After a summer of record heat on one U.S. coast and record cold on the other, epic floods, an oil disaster, tropical storms, and earthquakes, many businesses are wondering how best to plan for all the major disruptions that climate change will undoubtedly bring.
In an article published by Reuters in August and written by the organization, BSR (Business for Social Responsibility)—a global network of companies focused on sustainability—several solutions to planning for unpredictability are explored. The article’s author states that humanitarian crises, economic disruptions, and weather-related disasters during the last century have cost more than one trillion dollars and resulted in the death of more than 800,000 people.
But trying to predict the future by looking at past events does not accurately help forecast specific climate events and their outcome. Rather than relying on predictions, the article’s author believes that the key to best managing the effects of future climate change is preparedness.
The Intergovernmental Panel on Climate Change (IPPC) outlined this approach in its Climate Change 2007 executive summary. Some of the key points in the summary were:
- Climate-change related vulnerabilities in industry and society are closely related to extreme weather events not gradual climate change, and climate change alone is not the main factor in considering sustainability.

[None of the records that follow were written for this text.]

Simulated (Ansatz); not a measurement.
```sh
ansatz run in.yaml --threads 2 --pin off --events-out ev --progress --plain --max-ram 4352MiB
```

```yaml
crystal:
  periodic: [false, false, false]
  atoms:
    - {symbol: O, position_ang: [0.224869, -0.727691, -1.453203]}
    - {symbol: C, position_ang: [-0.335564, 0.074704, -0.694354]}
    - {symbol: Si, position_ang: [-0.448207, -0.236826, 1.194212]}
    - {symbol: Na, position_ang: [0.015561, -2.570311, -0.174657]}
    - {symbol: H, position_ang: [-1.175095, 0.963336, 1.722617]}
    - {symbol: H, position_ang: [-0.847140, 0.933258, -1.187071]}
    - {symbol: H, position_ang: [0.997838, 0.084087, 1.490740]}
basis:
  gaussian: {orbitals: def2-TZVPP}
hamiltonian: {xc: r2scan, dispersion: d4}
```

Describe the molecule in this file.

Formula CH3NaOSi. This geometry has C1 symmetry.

- Vulnerability related to climate change is worse in high-risk locations such as coastal areas, and regions where the economy is closely linked to climate-sensitive resources including agriculture, forest products, water, and tourism.
- Poor communities are especially vulnerable.
The BSR article focuses specifically on four specific themes: developing literacy, indentifying impacts, evaluating priorities, and building resilience. For businesses, developing literacy means coming to an understanding of how climate change will most like affect the organization and how to cope with uncertainty. The negative impacts on health, food, water, ecosystems, and coastal regions should be looked at as risks and also opportunities, as there is the chance to develop new solutions.
With regard to identifying impacts, the worst impact is like to come from extreme weather, particularly in areas prone to flooding. This will affect business operations that depend on capital assets such as energy, fixed resources such as mining, extended supply chains including retail and distribution, and climate-sensitive resources such as agricultural and forest products, tourism, and water demands.
Once these impacts have been identified, they can be utilized to determine relative areas of concern. This assessment will help organizations evaluate priorities to develop the likely climate change hazards that will have the most financial and human effects on the business.
Finally, the BSR article states that building resistance will involve two steps. First making “if-then” decisions, such as if a major drought happens near a water-intensive plant, then what the company do? The solution should include traditional disaster planning and contingencies for sudden changes in needs or critical supplies.
And second, companies should take proactive steps so that new buildings, plants, and infrastructures are built to withstand extreme events, and at the same time, pulling back on development in high-risk areas and preserving wetlands, forests and other natural resources that can provide nature protection against weather-related disasters.